There’s quite a bit of blood in the film. Graphic imagery of scalpels cutting into skin and plenty of other things that made me temporarily pay attention to my knitting. The most horrifying thing about it, though? How well it evoked just how miserable it can be to be a teenage girl.
I recognized myself in Pauline. Not the erotic obsession with blood, nor (if I’m really honest) the affection for her little sister. But when I was a teenager I did walk around for a few years in beige clothing a few sizes to small. I walked ridiculously straight instead of hunching over, but the effect was the same: it was a defiant rejection of “normalcy”, a refusal to even try to assimilate.

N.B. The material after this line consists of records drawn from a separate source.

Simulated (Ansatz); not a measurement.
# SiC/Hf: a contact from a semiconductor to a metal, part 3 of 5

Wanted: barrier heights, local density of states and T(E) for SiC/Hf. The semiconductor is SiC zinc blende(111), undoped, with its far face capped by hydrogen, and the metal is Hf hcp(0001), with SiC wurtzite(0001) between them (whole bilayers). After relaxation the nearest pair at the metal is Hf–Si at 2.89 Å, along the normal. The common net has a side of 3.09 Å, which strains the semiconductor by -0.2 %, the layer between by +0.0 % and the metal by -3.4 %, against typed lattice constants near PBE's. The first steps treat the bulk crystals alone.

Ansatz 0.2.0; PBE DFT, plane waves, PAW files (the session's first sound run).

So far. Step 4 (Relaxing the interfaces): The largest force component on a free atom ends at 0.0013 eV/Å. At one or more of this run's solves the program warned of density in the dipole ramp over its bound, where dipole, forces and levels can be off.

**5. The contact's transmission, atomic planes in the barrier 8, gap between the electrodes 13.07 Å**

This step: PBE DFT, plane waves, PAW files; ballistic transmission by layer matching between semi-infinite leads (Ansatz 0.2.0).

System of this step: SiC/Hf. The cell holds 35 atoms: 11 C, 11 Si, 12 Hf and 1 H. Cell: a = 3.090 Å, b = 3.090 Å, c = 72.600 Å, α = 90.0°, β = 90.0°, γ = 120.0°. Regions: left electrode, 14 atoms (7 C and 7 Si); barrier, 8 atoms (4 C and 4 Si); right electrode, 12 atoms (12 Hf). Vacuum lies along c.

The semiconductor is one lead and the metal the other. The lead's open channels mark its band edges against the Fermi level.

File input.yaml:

It wasn’t until I watched Excision that I realized that maybe I dressed and moved in an unflattering way to make being unattractive feel like a decision instead of a curse.
Obviously there were other reasons. It was also – not to get too academic on you – a fairly transparent attempt to subtract myself from the male gaze, understandable considering I grew boobs when I was 11 and still very much a kid (an urge also exhibited by a side character in another film from the festival, American Mary). There was also the fairly ridiculous hope that if I made myself into ugly enough a duckling I stood a chance to emerge one day, after a summer break or a movie make-over, a blindingly gorgeous swan.
I don’t pretend to understand Pauline. I don’t even know whether my interpretation of her behavior is correct – it’s just a projection of my history on a suitable character. My point, however, is that the movie made me think more than many others I’ve seen recently. Despite the non-realistic genre and style, it felt personal.
When I read Kier-La’s description of Cutting Moments (Buck, 1997) I vowed that this would go on the list of films I never ever wanted to watch. Little did I know she’d show the most notorious clip, in a darkened cinema I couldn’t escape from. When I saw the steel wool my stomach knotted up. When the main character started doing what I knew she was going to do, I looked down.
But then I snuck a look. And the rest of the clip, I kept alternating between looking away repulsed and being unable to resist a fascinated glimpse. I felt queasy when it was done, but also oddly triumphant. Like – and here I recognize again something Kier-La describes – I’d been put to the test and survived.
I still don’t know why I watch horror. I still need to steel myself before I do, and there are still films I do not ever want to see, whether they have redeeming artistic value (Saló) or not (The Human Centipede). But I think I’m starting to understand the pull these images can have, both because they often accompany tantalizing themes and ideas and because after each of these films (or clips) I felt like I’d experienced something new.
And so we go on. We worry at the scab. We probe the loose teeth with our tongue. We scratch at the itch even if we know the relief it offers will be short-lived. We do things that hurt, because after that the pain is just an impotent memory. We watch images that will haunt us, because once they are part of our lives we can’t remember what it was like before. (Also, clearly, we write long-winded, rambly posts analyzing how we feel. If the “we” is “me”, anyway).